This is one of the little boys at the VBS. Fuomo. He called me Mama.

Here's the whole group of the VBS kids.

this is Andy, the boy who held my hand and tried to scrap my freckles off.

You cannot really see him, but there is a lizard in this picture. This was my first of many lizards. This was my first night back in Bamenda after spending 10 days in Kumbo.

This is outside the guesthouse in Bamenda (I took this after I moved from the Grebes' and into the SIL guesthouse).
Here's the front of it.

Can you get a feel of how often the power goes out? And these are only about half of the candles that were there.

IT'S THE DOORBELL!

This is Courage, from the Pinyin village. He's the youngest.

This is Divine Favour. He's before Courage.

And Awa, with some neighbor kids. He's the middle child, but I didn't really meet the older two siblings.

This is Mama Vivian. She was fun.

And her pig.

Here's the whole team!

This is the sack of potatoes. Yep. It was huge. I left it with Papa Daniel in Tunen and I'm pretty sure there were still at least a quarter of them left.

This is Helen and one of her nieces.

I don't think I talked about this. This was my bed in Awing. I shared it with Helen, but it wasn't so bad.

Helen's family's chickens.

Me with my hair braided.

My Babanki team! They may have understood me the least, but they were such a blessing to me.

And not just because they gave me this basket. With a pineapple.

Pastor Gabe, the Babanki liaison. He kept asking me when I was coming back to record with his other villages. I told him I'd come back when God brought me back.


This is me with my hair half down.

And all the way down. Oh yeah. I'm styling.

This is the main room of the guesthouse. I stayed here a lot. I honestly came back to the guesthouse sometimes and felt like I was coming home.

It's a bag of water. That was fun.

My Tunen team! They were all old men... Papa Daniel is on the far left, next to me. I stayed with him. He's 63 and says he worked at the bank for 50 years.

I call it Tunen, but in reality that is just the language I was working with. The village itself is called Endikimiki. That's what the sign says, in Tunen.

This was my room at the Wycliffe Associates Annex. I called it "the Wycliffe place over there." until I realized when people said the Annex, this was what they were talking about. 

They have a laundry machine. And running hot water. And I had my own bathroom connected to my room. I almost threw a party and I was pretty sure I was in heaven.

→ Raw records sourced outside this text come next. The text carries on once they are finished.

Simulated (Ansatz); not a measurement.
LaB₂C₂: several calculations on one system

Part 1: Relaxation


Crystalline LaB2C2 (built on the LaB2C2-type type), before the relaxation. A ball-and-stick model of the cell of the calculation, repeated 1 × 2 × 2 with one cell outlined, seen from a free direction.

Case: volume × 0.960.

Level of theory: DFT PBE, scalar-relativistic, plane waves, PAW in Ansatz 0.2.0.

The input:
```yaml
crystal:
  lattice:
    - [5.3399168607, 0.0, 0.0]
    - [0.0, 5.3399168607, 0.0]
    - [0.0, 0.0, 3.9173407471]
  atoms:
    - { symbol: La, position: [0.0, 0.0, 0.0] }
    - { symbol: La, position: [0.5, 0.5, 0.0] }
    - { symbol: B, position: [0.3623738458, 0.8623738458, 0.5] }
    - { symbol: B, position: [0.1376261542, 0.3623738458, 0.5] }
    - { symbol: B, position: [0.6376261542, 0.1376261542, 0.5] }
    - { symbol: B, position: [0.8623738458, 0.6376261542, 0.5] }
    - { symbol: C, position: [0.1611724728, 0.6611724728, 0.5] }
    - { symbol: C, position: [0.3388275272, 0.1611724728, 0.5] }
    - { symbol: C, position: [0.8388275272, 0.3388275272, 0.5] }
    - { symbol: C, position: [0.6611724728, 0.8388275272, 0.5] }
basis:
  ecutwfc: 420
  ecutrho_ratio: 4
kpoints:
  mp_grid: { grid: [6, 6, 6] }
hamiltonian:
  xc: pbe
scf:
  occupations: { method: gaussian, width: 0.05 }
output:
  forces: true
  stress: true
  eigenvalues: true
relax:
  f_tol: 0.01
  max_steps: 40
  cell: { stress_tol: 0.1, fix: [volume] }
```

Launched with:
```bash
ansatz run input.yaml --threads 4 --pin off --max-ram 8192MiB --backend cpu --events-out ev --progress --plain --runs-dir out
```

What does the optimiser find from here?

This is me at the Pentecostal church, The Lighthouse Chapel. They danced. I clapped.

Nice try, Cameroon. I wish I had gotten a picture of their other soda, American Cola, but I never had it.

Me, Julie, and Mirjam! Those girls were so great. They ran all over creation with me on my last day to help me get some jewelry for souvenirs. And they took me out a lot while I was in Yaounde, especially Mirjam. They are great .

I took over the Annex commons room. I had a wonderful internet connection and it was comfy when I decided I should probably get back to work. Also, the kettle was right there. I probably drank 20 cups of tea in the 7 days I was there.

Me and Sandrine, right before I left for the airport! Sandrine was great, too. She's the one who worked everything out on the Cameroonian side so I could come to Cameroon in the first place!

Me at the airport. I wasn't nearly as scared as I look. The Yaounde airport has three gates and I think two planes fly in everyday. The Brussels plane and the Air France plane.

They tagged my backpack. I don't know why.

This was me when I got home. I was about five seconds away from falling on my bed and straight to sleep. This was thirty hours later, which is why I look.. not great.

And that is my Cameroon trip in a nutshell. A very small, condensed nutshell. I have a few more good pictures I might put up (none of elephants... another reason I have to go back to Cameroon) but that'll be later. I still have three weeks before school starts, so keep checking back weekly (or so) for updates on how I'm doing and maybe (hopefully) more pictures.

Tuesday, August 7, 2012

Home again, home again

After spending so much time just living out of one bag I feel like my room is so cluttered. There's so little space... It's odd coming from rooms with barely anything in them to coming back to my room of 19 years, where there is memorabilia of my life everywhere. This room is so close to my heart. This house is so dear to me. And yet... it feels almost wrong to be here now. I'm not working anymore. I can't walk to the office. I'm in America now.

It is nice to be home, yes, but I'm going to be a little cliched and say, if home is where the heart is, I think my real home is in Africa now. I know it is early in my life to say where I think I'll be in ten years, but it feels so right doing that. Of course, it also felt so right working at the Bowery a couple years ago and working at the Hispanic Day Camps over the years. Working for God, whatever I do, always feels like the right thing to do. I never have the same feeling when I'm doing other types of work. It's the feeling you get when everything in your world lines up and you KNOW you're doing something that God wants you to do. I do believe that everything you do is what God has planned for you and everything should be done for His glory, but doing something like this versus studying... It's not the same.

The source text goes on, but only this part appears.